Instead of recognising that the owners of capital might be using us,
we imagine ourselves to be in control, and the owners of capital to
be our servants. We think we are sophisticated, knowing consumers
who know a bargain when we see one, and companies exist to meet our
every caprice and whim, rather than the reverse.
Campaign
groups try to publicise the exploitation of suppliers that is the
cost of low prices to ‘the consumer’. I wonder whether,
identified with the capitalist class, we in some way enjoy
supermarkets acting as our agents in pushing other working class
people to the limit so we can feel we’re getting a bargain. Isn’t
there a seductive joy in being able to feel like the oppressor, like
a proxy slave owner with all these poor little people slaving away so
we can pick our week’s shopping off the shelves? And what about the
fast food customer bullying and patronising the person serving the
burgers? Isn’t there an element of acting like the lord of the
manor in that behaviour? Isn’t that part of the deal, that you get
to boss somebody about?
However,
the supermarkets’ own marketing patter describes our slavery
accurately enough, though they put it in advertising code . They
describe us as ‘discerning consumers with an eye for price’; decoded,
that means that we’re broke and overwhelmed with debt. They say we are
‘leading today’s high pressure, busy lives’.
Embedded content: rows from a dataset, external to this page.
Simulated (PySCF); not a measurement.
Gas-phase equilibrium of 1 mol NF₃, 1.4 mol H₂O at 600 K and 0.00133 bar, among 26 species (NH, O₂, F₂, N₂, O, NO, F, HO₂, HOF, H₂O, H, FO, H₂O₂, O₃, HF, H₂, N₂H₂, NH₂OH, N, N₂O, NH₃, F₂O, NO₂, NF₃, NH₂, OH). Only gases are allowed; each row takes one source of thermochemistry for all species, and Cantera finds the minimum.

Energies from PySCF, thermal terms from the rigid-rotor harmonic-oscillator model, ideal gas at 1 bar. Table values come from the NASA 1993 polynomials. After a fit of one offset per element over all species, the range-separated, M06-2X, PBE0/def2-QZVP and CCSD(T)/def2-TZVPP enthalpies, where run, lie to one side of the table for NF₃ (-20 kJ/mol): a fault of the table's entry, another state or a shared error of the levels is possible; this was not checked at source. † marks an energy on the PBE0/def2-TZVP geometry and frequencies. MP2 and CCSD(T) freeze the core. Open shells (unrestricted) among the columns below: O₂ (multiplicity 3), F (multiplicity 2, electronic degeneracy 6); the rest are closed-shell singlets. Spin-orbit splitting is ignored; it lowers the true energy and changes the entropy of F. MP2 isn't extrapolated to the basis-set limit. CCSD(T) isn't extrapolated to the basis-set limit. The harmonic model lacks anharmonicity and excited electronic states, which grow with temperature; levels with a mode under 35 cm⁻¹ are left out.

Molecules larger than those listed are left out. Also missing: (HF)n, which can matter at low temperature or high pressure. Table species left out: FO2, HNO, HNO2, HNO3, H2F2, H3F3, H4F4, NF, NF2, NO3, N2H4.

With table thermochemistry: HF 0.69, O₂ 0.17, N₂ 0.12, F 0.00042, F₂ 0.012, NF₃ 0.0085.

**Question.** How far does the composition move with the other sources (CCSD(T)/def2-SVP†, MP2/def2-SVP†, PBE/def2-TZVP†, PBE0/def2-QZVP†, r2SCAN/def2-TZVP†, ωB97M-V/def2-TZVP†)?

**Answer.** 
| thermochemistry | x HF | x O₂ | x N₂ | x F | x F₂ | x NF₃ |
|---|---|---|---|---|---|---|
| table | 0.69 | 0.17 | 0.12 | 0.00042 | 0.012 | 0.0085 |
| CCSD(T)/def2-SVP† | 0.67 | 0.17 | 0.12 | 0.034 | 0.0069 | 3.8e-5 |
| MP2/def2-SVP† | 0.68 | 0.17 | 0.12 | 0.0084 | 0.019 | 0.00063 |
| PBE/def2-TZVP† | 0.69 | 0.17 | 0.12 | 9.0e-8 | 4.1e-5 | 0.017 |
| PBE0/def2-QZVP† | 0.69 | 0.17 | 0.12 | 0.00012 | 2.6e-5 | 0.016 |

That means we’re overworked, sweated labour just like in Dickens’
time, but repackaged as living some kind of exciting fast-lane
lifestyle. We’re not even consumers, not really. The capitalist
is the ultimate consumer. The cost of our labour is the total value
of keeping us going, keeping us fed, housed, entertained and all the
rest of it, so low prices in the shops means that we are cheaper too.
The rich are sophisticated consumers of our labour and they
certainly know a bargain when they see one.
My
argument, in short, is that we are characterologically adapted to the
capitalist system; that we feel no need to get rid of it because of
the firmness of our defences against knowing just how merciless it
really is. How could it be otherwise, when we have created it and
lived in it for so long? This view has the virtue of explaining why
we stubbornly hold onto this exhausting, murderous society of rich
and poor, user and used; but I can see how it might appear to be a
pessimistic outlook.
However,
I don’t think it is. It seems to me that that hope lies in a
paradox here; paradoxically it is in admitting our slavery that our
freedom lies.
Our
difficulty is in realising that, no matter how seductive the consumer
society is, we are still wage slaves, and our lives are lived, as
Fromm says, ‘for purposes outside ourselves’. And it seems to
me that if enough of us were to face up to that seemingly unbearable
fact, and start to take back our capacities and set about using them,
then that could be the beginning of the end for capitalism. It could
also be the beginning of a completely new system, where our common
purpose is the fullest development of every single person in the
world.
PETER
RIGG

The
way the world can feed itself
That
was the headline of an article in the Sunday Times (27 April)
by their Economics Editor David Smith. The way he endorsed was
allowing “large, technologically
sophisticated agro companies” to take
over food production from peasant farmers in Africa and elsewhere.
Yes, but what will happen to the millions of dispossessed peasants
this would create? How will they be able to get money to buy food?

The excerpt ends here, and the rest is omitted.